A longtime, active member of the CFESA and its current vice president, Coleman's revered not only for his high standards of customer service, professionalism and forward-thinking but also for his integrity, honesty and respectfulness.
Coleman shrugs off this praise. "We try to show up when we say we're going to show up, and always call afterward to make sure our customers are satisfied with the repair," he says. "We just try to do what we say we're going to do — not everyone does that I suppose."
Since buying the 67-year-old Commercial Kitchen Parts & Service in 1994, Coleman's grown the business into a full-service service agency and parts house with national distribution. The company has five offices in Texas — including two locations in San Antonio, one for inventory, parts sales and technicians and the other for customer service agents — in Austin (opened 1996), Corpus Christi (2004), and McAllen (1995). "Commercial Kitchen now has a territory that spreads from El Paso to Temple, Texas to Austin, to Victoria and Southwest Texas," says Coleman.
An operations guy at heart and former restaurant manager, Coleman brought his love and knowledge of the inner workings of kitchens to his current company. After managing various Luby's locations day and night for 10 years as well as working as a corporate foodservice operator for Prince Food Systems, a slightly burnt-out Coleman switched gears.
Sometimes the future has a way of giving us signs.

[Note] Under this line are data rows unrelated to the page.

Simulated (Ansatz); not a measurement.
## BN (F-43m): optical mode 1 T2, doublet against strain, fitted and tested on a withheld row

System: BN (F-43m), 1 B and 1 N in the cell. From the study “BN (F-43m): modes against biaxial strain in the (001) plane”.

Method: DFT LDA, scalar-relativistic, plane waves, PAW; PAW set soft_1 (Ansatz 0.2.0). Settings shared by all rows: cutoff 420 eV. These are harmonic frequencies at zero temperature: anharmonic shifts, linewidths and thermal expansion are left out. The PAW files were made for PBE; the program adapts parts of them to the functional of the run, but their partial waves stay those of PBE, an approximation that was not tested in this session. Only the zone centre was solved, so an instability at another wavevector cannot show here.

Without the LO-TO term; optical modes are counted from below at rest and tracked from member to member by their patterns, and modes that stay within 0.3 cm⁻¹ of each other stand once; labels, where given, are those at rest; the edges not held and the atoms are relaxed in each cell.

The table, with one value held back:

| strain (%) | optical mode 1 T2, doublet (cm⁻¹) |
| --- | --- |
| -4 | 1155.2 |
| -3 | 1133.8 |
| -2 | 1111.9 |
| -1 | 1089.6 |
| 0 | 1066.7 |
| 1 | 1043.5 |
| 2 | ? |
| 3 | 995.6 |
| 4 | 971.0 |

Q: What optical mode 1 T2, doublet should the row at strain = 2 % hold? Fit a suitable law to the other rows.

While visiting his parents in San Antonio, his then dream-location, Coleman looked around for a restaurant to startup or renovate, landing on a service agency instead. And not just any service agency.
"The owner was retiring and listed it for sale; it was ripe for growth," Coleman says. "His values and mine were very aligned so it was the perfect opportunity." After structuring a creative deal through a good broker with the former owner and help from his family, Brock realized he hit the jackpot.
"Back in my restaurant management days, I thought all the money to be made in the restaurant business was going to the repair companies. Now I know it really goes to the insurance companies and banks," he jokes.
Following a short bump in the road after 9/11 when Coleman says he overextended the company at the same time customers were slowing down their payments, representatives from the service agency met with financial experts to clean up the books and set some standard operating practices with the intent to regain solid footing. These plans even called for pulling back on growth plans in 2002 and deciding to close its Houston office that same year.
Since then, however, the CFESA-certified company has grown its revenues year-over-year, even landing a coveted spot on Inc. Magazine's prestigious List of the 5000 Fastest Growing Companies in 2008. Yes, the year of The Great Recession. That year, Commercial Kitchen posted $9.9 million in revenue and showed 55 percent sales growth between 2004 and 2007. Last year, Commercial Kitchen raked in $15 million in sales, capitalizing on lessons learned from the past — don't overextend, watch the metrics closely and maximize on thriving resources.
After buying the company Coleman experienced a steep learning curve, but he says the previous owner was very supportive and the transition went smoothly. "The employees were very happy and had strong business ethics, and the customers were also very happy so it was a great culture all-around," he says. "Mostly, what I brought to the company was a little empathy from the customer standpoint. I figured if I could deliver the level of service to our customers that I always wanted as a restaurant manager, then we would have a good thing going."
Early on, Coleman knew he had a big job to do: maintain Commercial Kitchen's already established excellence in delivery of service. But he also knew the time was right for growth. The company went from 34 employees to 107 and now services clients across the United States through its OEM parts distribution business. In addition, Commercial Kitchen serves as a primary center for CFESA technical training and equipment demos.
OEM parts sales currently account for 45 percent of Commercial Kitchen's business, with the remaining revenues coming in the form of service sales. In addition to distribution contacts with most manufacturers, "We still maintain inventory in each office with a parts counter for local, retail customers," Coleman says.
With two million parts in inventory, Commercial Kitchen is unlike most other service agencies these days, many of which have sold off or closed down the parts side of their business in light of fierce competition from national parts distribution warehouses. In fact, the company has actually grown — not decreased — the inventory over the years. Last year parts sales brought in more than $6 million.
"It's a large part of our business and we dedicate a lot of resources to growing that side," Coleman says. "All of our employees have a deep level of training so if someone needs something most of us are able to help customers identify the parts they need." In fact, he adds, "We have a reputation for having the right part at the right time." Quality customer service has the upper hand over the big, primarily online-only warehouses in this case.